Python Regex re.compile query-CodePudding

I'm trying to find get a list of required names from list of names using a regex query.

csv file: FYI, I converted Countries from Capital to small letters

searchList:

['AU.LS1_james.aus',
'AU.LS1_scott.aus',
'AP.LS1_amanda.usa',
'AP.LS1_john.usa',
'LA.LS1_harsha.ind',
'LA.LS1_vardhan.ind']

I'm trying to get a list of each group like this,

[
['AU.LS1_james.aus', 'AU.LS1_scott.aus'],
['AP.LS1_amanda.usa', 'AP.LS1_john.usa'],
['LA.LS1_harsha.ind', 'LA.LS1_vardhan.ind']
]

Using the following regex query: \<({region}).*\{country}\>

for region, country in regionCountry:
    query = f"\<({region}).*\{country}\>"
    r = re.compile(query)
    group = list(filter(r.match, searchList))

I tried re.search as well, but the group is always None

FYI: I also tried this query in notepad find using regex functionality.

Can Anyone Tell where it's going wrong in my script.? Thank you

CodePudding user response：

Without regex:

split
And a dictionary to group the entries:

Data

entries = ['AU.LS1_james.aus', 'AU.LS1_scott.aus', 'AP.LS1_amanda.usa', 'AP.LS1_john.usa', 'LA.LS1_harsha.ind', 'LA.LS1_vardhan.ind']

Solution 1: simple dict and setdefault

d = {}
for entry in entries:
    d.setdefault(entry.split('.',1)[0], []).append(entry)

Solution 2: defaultdict

from collections import defaultdict
d = defaultdict(list)
for entry in entries:
    d[entry.split('.',1)[0]].append(entry)

Result is in d.values()

>>> list(d.values())

[['AU.LS1_james.aus', 'AU.LS1_scott.aus'],
 ['AP.LS1_amanda.usa', 'AP.LS1_john.usa'],
 ['LA.LS1_harsha.ind', 'LA.LS1_vardhan.ind']]

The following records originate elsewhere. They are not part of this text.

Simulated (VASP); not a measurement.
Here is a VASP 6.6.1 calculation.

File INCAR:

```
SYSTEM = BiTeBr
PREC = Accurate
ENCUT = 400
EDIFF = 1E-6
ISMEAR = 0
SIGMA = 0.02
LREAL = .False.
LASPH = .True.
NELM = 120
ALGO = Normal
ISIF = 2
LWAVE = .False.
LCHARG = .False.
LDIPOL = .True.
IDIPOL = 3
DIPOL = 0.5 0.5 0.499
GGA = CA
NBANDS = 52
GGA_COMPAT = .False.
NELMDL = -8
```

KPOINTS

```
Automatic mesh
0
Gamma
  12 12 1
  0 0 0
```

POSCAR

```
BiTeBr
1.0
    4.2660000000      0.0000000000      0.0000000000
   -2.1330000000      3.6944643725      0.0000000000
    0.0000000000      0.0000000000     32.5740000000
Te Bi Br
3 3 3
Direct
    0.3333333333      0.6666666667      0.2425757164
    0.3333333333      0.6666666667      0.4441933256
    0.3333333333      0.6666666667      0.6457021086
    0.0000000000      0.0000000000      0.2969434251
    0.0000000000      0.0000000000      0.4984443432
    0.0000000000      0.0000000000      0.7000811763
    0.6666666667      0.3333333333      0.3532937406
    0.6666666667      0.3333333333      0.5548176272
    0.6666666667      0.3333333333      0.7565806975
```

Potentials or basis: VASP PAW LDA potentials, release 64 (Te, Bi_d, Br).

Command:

CodePudding user response：

I thank you all for trying to assist my question. This answer worked out well for my usage. For some reason python doesn't like \< and \>. so i just removed them and it worked fine. I didn't expect that there could be some limitations using re library.

Answer: ({region}).*\{country}